New Zealand fertilizer companies say world prices are now volatile, after decades of relatively flat graphs, but they won’t endorse alarmist talk of the world running out of major nutrients, like phosphate, potash and nitrogen.
Ballance chief executive Larry Bilodeau concedes that the
worlds supply of phosphate rock now appears to be falling, meaning that technically the “peak” of production has been passed.
However, Morocco still has 100 year-plus supplies, China has reserves and other deposits will become economic to mine if world prices rise.
So are kiwi farms exposed to much higher fertilizer prices as the world population grows and the demand for more food increases?
Bilodeau believes food and fertiliser prices move in tandem and “fertiliser prices won’t rise above farmers’ capacity to pay”.
He calls this a self-correcting system, whereby if food and fibre prices remain low, farmers can’t afford any more fertiliser and the rock phosphate sellers can’t lift their prices.
Ravensdown chief executive Rodney Green concurs, with some caveats.
“Biofuels production helped create the big spike in fertilizer prices in 2008 and may do so again, while the supply of higher-grade phosphate rock (suitable for superphosphate) is diminishing within the bigger rock-reserves picture,” he said.
This country’s use of imported mineral fertilizers has other built-in safeguards, like effluent irrigation in the dairy industry and industry dominance by two farmer-owned co-operatives which don’t over-sell fertilisers to farmers.
It makes good environmental and economic sense to budget your nutrients and only buy what you need, both leaders emphasized. Nutrient budgeting is widespread, which is not the case in developing countries.
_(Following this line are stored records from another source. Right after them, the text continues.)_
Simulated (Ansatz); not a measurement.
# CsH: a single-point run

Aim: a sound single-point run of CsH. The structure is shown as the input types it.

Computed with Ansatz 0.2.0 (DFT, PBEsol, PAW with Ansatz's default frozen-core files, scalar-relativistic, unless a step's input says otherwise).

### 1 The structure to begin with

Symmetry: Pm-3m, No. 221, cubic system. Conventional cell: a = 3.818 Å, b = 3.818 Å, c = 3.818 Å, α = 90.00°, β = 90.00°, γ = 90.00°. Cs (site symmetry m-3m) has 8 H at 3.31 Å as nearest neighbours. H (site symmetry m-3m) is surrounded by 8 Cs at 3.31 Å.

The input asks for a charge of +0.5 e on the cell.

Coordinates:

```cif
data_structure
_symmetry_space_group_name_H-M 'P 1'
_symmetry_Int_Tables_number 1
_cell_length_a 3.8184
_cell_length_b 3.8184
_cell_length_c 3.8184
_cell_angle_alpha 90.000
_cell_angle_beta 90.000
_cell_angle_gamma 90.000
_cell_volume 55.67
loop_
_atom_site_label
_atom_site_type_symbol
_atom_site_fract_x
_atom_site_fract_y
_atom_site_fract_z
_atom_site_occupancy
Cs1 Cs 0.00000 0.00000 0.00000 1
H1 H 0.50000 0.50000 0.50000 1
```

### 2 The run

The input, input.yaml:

We put a lot of effort into accurate placement of nutrients, because NZ farmers work at the top of the response curve, which means fertilizer which is not placed where it is needed, is wasted.
Bilodeau and Green were commenting on two recent Australian articles in which academics warned of growing demand for phosphorus, because of population growth and aspirations towards meat eating, while known reserves of rock are dwindling.
Respected Australian science communicator Professor Julian Cribb, a former adjunct professor at the University of Technology Sydney (UTS), said the cost of nutrients could rise 500% to 1000% over the next 20 to 30 years and called for a national nutrient plan which would encourage loss minimization and recycling.
Large proportions of applied nutrients are lost to excretion, exporting and erosion, he said.
“The nation which can most successfully close the loop on nutrients by recycling will be at a global economic, nutritional and competitive advantage as well as having cleaner water and a healthier natural environment. “It will be more food secure on a planet destined for global food insecurity,” Cribb said.
Fellow UTS researchers Dana Cordell and Stuart White have argued that phosphorus supply is finite and more than one-third of the world’s need comes from Morocco, from politically unstable regions.
China has the largest known reserves, but in 2008 it placed a tariff on exports to protect domestic supplies.
The US, thought to have just 25 years of deposits left, stopped exporting a decade ago and has begun importing
Diammonium phosphate (DAP), which is the main phosphatic fertilizer in countries which do not use superphosphate, recently rose in price by 50% to US$450/tonne, but that is a long way short of its 2008 peak of $1260.
Humans consume three million tonnes of phosphorus annually in their food and excrete it again which has let some nations to consider recycling urine as a fertiliser.
However, Cordell and White (ww.phosphorusfurtures.net) also say maximum phosphorus production won’t occur until 2040—that is when the supply will “peak”.
Bilodeau said rising world prices for rock will encourage more mining. Saudi Arabia is building a massive DAP plant to use its own rock and even NZ has known reserves, under the sea on the Chatham Rise, which at US$200/tonne for rock, mining becomes viable.
World prices are only half that level now, but they did rise to US$400 briefly during 2008.
Bilodeau, a Canadian said his home country had hundreds of years of potash reserves, while urea is made from nitrogen in the atmosphere.
China can make considerable gains in efficiency of fertilizer use and would be forced to make cuts in tonnages applied because of environmental pollution due to over-fertilizing.
Fertilisers in China have been cheap, offering quick yield boosts without monitoring or technological advise, but he loss of nutrients into water had been huge, and could not continue, Bilodeau said.
It has been estimated China uses 40% more fertilizers than its crops need, resulting in about 10 million tonnes of fertilizers a year being deposited into rivers an lakes.
China produces 24 of world grains, but uses 35% of global fertilizer tonnages.
Green said Ravensdown’s plan to use huge Southland coal deposits to power a urea plant was very exciting, because it would substitute for imported nitrogen fertilisers.
“We have the raw material in abundance to produce something that NZ farmers need.”
Ravensdown has joined with Solid Energy to confirm the economic viability of a plant, and the study is expected to be finished soon, Green said.
The plant, which could cost upwards of US$1 billion, would produce up o 1.2 million tonnes a year of urea form up to 2 million tonnes a year of lignite.
Current impost of about 500,00 tonnes annually would be replaced and 750,000 tonnes generated for export, which at 2008 prices would generate about $1.5 billion of export equivalent income, Green said.